At the bottom of the community was a dirt or semi paved track, off of which led a grass path in the direction of the river. We decided to follow the track for a while. We had to move some fallen branches to carry on in that direction (did I mention that this was in wind and rain?) but soon we popped out at .... a barricade, blocking the RAVel But we were on the good side of it! So suddenly we were back on track and Namur (30 km distant) again seemed within easy reach.
Except for being drenched, it was in fact easy to reach Namur. But we had decided we needed a hotel, and for that we needed the Tourist Information. We spent an hour circling around the town, asking for directions. People had a lot of different ideas, including one police officer. We never did find it. But we did stumble on the Ibis hotel, one of relatively few hotels in the city. The price was 80 euros. We reluctantly took it. They also wanted 15 euros each for breakfast. These guys are jokers!
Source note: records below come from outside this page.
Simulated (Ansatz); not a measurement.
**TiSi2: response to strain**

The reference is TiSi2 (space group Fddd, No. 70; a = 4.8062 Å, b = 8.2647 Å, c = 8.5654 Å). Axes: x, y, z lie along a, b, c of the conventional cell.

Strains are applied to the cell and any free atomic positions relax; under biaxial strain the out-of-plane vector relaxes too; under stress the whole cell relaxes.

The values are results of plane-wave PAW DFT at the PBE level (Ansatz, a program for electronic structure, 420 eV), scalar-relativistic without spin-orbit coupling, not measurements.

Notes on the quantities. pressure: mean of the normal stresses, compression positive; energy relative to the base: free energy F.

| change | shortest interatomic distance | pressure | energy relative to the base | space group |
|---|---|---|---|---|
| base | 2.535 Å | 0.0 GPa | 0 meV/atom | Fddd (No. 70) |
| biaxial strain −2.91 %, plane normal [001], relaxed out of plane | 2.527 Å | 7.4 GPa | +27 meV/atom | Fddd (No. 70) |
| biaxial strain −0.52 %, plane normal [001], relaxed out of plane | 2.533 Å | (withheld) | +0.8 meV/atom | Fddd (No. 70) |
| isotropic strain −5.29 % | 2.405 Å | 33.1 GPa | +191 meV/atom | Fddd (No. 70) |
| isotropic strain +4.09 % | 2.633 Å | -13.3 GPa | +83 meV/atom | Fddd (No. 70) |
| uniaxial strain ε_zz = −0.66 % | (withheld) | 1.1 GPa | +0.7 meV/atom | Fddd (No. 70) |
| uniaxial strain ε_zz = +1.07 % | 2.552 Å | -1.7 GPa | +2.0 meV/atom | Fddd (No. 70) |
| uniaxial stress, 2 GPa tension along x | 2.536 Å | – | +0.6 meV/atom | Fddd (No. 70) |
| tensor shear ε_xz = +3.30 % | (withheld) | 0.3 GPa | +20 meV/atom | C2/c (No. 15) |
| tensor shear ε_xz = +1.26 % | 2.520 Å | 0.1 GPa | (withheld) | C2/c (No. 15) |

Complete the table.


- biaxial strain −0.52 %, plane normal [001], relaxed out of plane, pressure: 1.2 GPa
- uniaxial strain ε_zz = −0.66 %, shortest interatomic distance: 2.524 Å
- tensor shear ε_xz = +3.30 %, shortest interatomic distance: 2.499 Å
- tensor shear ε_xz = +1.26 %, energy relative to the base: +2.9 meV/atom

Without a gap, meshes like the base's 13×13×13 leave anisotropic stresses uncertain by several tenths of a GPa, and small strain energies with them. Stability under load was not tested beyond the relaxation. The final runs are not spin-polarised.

We stumbled into our simple, clean, but overpriced room and immediately spread our soaking tent parts all over.
When we had recovered sufficiently, we walked out for a look at the town. Namur is at the confluence of the Sambre and the Meuse. As is often the case along rivers, high points are occupied by castles. Namur has a large citadel on th esouth side of the Sambre. This has played a role in European conflicts over the centuries, and there are tours that tell the story. However, it's up a hill, so we stuck to the lower town.
While Namur has its share of interesting buildings, has a pedestrian area, and a super river location we just did not find it all that thrilling. The buildings are a bit higgledypiggledy, and the pedestrian areas not well attended. Instead there is a main shopping street that still somewhat has cars. The stores on this street are fairly standard. We did not find any signs of farmers' market, a really lot of bakeries or cheese shops, or even chocolate shops. For Europe, its just kind of a normal town.
On the other hand, the rain mostly stopped, so I was able to make some photos. We also visited two churches. Have a look and see what you think.
Tomorrow, we head up the Meuse! Brussels was a big thumbs up, while the canals to Namur were thumbs down. Belgium has until we reach Givet to come out with a positive rating!
p.s. Being blockaded/lost in the rain was really rough. Dodie kept on going through this, and used the GPS effectively to get us out. I am proud of her.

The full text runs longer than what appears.